Today I discovered Elena Rzhevskaya, a Russian writer who worked as a translator with the Soviet team who identified Hitler’s body after his death in 1945. She was entrusted with Hitler’s teeth during the search for a dentist who could identify them, and thus prove that the Fuhrer was really dead.
Rzhevskaya’s “Berlin Notes,” published in the Russian literary magazine Znamya in 1965, provided the first detailed account of the discovery of Hitler’s body. This information had long been suppressed in Russia because Stalin wanted to nurture a myth that Hitler was still alive.
During my research, I kept hearing that these “Notes” were grotesque, literary, not concrete enough for Western researchers. So of course I wanted to read them. But it does not appear that either “Berlin Notes,” or Rzhevskaya’s later book Berlin, May 1945 have been fully translated into English. I hope I’m wrong. Otherwise, this seems like a gap that needs to be addressed.
Here’s some more information about Rzhevskaya, pulled from a variety of sources:
By the will of fate I came to play a part in not letting Hitler achieve his final goal of disappearing and turning into a myth. Only with time did I finally manage to overcome all the obstacles and make public this ‘secret of the century’. I managed to prevent Stalin’s dark and murky ambition from taking root – his desire to hide from the world that we had found Hitler’s corpse.
–From Rzhevskaya’s page at her literary agency, which also includes her bio and more photos.
The fact therefore remains that the first time the world learnt the full story of how the Russians found and identified the corpses of Hitler and Eva Braun was when, on the 20th anniversary of the fall of the Third Reich, Yelena Rzhevskaya published in Znamya her Berlin Notes.
— The Death of Adolf Hitler: Unknown Documents from Soviet Archives by Lev Bezymenski, review by: R. Ainszte in International Affairs (Royal Institute of International Affairs 1944-), Vol. 45, No. 2 (Apr.,1969), pp. 294-295
A work that combines the documentary method with personal memoir is Elena Rzhevskaya’s Berlin, May 1945 … A translator with the Soviet Army as it took Warsaw and advanced to Berlin, Rzhevskaya was present when Hitler’s charred body was found outside his bunker (and was entrusted with the Fuhrer’s teeth, which she carried in a box for two days during the search for dentists who could identify them). Her eyewitness account of the taking of Berlin, reinfornced by her extensive archival work done decades later, is vivid and detailed.
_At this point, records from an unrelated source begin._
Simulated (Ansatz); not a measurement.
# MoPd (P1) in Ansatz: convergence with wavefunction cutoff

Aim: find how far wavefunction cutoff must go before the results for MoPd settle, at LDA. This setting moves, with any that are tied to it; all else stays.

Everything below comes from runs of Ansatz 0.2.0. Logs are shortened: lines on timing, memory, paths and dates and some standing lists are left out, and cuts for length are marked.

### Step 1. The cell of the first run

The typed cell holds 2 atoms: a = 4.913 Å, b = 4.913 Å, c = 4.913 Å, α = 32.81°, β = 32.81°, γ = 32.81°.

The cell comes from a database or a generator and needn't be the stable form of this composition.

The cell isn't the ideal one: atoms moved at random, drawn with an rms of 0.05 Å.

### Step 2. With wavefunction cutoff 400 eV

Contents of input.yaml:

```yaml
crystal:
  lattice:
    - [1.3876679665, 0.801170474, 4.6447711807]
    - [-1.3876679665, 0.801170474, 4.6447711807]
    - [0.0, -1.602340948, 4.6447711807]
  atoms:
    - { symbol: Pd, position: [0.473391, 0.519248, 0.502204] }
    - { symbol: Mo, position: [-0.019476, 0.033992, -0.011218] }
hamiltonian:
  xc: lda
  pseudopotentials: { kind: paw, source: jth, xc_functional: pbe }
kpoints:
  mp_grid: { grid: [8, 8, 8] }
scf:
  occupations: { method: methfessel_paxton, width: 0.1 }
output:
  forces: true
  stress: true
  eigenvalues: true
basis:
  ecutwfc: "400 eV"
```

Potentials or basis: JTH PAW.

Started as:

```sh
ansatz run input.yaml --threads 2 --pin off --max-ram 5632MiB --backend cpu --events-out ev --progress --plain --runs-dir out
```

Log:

— The last years of Soviet Russian literature: prose fiction, 1975-1991, by Deming Brown
Yelena Rzhevskaya, the interpreter with the Smersh group, later recounted how on the evening of May 8, when Soviet troops prepared to celebrate the German surrender, she was given a box covered in red satin and told to guard it with her life. She described it as “the sort used for cheap jewelry.” The box held Hitler’s jaws. Rzhevskaya was given it because, as a woman, she was considered less likely to get drunk that night and lose it.
— “Hitler’s Jaws of Death,” Anthony Beevor, a NYT Op-Ed
In the smouldering ruins of Berlin, Elena Rzhevskaya stooped by a radio to hear the announcement of the Nazis’ final capitulation, a small box clutched to her side. It was 8 May 1945 and at Karls-horst, on the edge of the city, the German high command had surrendered to Russian, British and American forces.
But the young interpreter from Soviet military reconnaissance was subdued as her comrades across the city broke into wild celebrations.
Tucked in the satin-lined box she was clutching were the flesh-specked jawbones of Adolf Hitler, wrenched from his corpse just hours earlier by a Russian pathologist.
A burnt body thought to be the Fuhrer’s had been found by a Red Army soldier near his bunker days before, but Joseph Stalin ordered the discovery be concealed.
‘Only two officers knew what I was carrying and I had to keep my tongue,’ Rzhevskaya, 85, told The Observer in a rare interview at her Moscow apartment.
…On 8 May, as Soviet soldiers in Berlin’s streets shouted with joy at the news of German surrender, Rzhevskaya poured wine for her colleagues with one hand – while clamping the little box to her side with the other.
‘Can you imagine how it felt? A young woman like me who had travelled the long military road from the edge of Moscow to Berlin; to stand there and hear that announcement of surrender, knowing that I held in my hands the decisive proof that we had Hitler’s remains.
— The Guardian
Read an excerpt from Berlin, May 1945 on p. 48 of Germany, 1945-1949: a sourcebook on Google Books here.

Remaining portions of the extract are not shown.